This might be your time—even during crisis. In fact, positive things may be on the horizon for you as you consider a promotion. Not only does a promotion come with a salary increase, it also comes with stature, power, decision making, and rank amongst the troops. 

However, a promotion is most likely a big step in your career plans—so you need to be aware and prepared. 

Ask yourself a few questions. 1) Is this promotion worth the additional stress and responsibility? 2) Will your peers and upper management be supportive? 3) Are you willing to compete with your peers that also might be gunning for the same job? 4) Are you the right and/or ideal candidate? 

These questions are important—and reflection is required if you’re going to take the leap.

Here are a few things to consider.

First, and foremost, make your decisions based on your evaluation of your qualifications for the job. 

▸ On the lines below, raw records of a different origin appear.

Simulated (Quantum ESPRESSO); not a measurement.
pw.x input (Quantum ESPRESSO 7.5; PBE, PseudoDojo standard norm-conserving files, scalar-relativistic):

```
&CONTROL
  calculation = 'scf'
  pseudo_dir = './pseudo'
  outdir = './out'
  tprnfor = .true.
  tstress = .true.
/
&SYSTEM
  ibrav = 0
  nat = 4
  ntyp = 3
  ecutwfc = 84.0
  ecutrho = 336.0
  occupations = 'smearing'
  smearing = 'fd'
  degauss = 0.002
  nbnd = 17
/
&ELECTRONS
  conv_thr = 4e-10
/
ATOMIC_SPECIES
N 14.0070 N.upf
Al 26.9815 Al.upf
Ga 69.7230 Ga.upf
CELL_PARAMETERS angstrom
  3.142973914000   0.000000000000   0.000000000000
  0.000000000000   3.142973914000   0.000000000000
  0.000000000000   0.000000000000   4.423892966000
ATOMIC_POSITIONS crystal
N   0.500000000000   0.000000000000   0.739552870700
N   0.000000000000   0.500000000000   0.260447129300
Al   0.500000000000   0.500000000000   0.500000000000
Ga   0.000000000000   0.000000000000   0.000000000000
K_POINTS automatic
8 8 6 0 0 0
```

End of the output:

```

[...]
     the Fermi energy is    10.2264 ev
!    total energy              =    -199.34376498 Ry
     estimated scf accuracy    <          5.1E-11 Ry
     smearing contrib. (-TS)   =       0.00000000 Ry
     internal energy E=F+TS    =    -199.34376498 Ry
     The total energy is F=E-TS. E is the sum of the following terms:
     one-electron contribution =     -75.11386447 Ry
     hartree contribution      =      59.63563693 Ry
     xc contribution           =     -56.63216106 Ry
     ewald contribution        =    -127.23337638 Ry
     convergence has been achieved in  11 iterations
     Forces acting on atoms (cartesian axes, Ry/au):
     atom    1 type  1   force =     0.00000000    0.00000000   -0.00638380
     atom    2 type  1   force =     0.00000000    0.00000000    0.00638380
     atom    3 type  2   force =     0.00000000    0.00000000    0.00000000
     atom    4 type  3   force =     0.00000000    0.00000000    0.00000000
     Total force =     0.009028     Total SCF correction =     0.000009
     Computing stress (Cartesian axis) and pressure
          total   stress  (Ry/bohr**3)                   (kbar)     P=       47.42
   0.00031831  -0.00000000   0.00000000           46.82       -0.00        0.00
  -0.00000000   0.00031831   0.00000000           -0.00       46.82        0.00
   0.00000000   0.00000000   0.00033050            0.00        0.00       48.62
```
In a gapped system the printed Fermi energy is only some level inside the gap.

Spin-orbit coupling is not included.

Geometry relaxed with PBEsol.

You might be up against the qualifications of another internal candidate or an external applicant. In these situations, you need to set yourself up to meet, as well as, exceed the expectations of the job versus the expertise of an alternative candidate. You need to treat this like you did when you won your initial job at the company and respond and prepare like you did for your very first interview. Develop a cover letter that outlines your capabilities for the promotion and update your resume so that it clearly communicates your accomplishments in your current job. Ensure that you completely understand the requirements for the job. It’s important that you measure each requirement and how your expertise meets the challenge. 

Make sure that the promotion is really a promotion.

Unless you’re trying to extricate yourself from a bad work situation with your current team or boss, then you need to make sure that the promotion is really what you want. Lateral promotions might not fulfill your goals. You need to make sure that you’re moving up the ladder. There’s no good rationale for asking for a new position if it doesn’t challenge you and move you up to the next level. Remember, you’re trying to elevate your own personal brand and your clout within the organization. Make sure that the promotion is really a promotion.

Market yourself—to the hilt. 

Make sure everyone that you currently work with knows your intentions and believes in you. Your most valuable resource is your current network. Once the hiring manager reviews your application, the first thing that he/she will do is vet you using the input from your current supervisor and team. If you know that the support is not there—then no need to apply. Make sure that you’ve already positioned yourself as an upwardly mobile employee, a trusted member of your team, and someone that is known to take on a challenge and succeed. Most importantly, you need to develop YOUR campaign. Make a concerted effort to market and shout out your current accomplishments. Brand yourself, create your own legacy. And go for that promotion.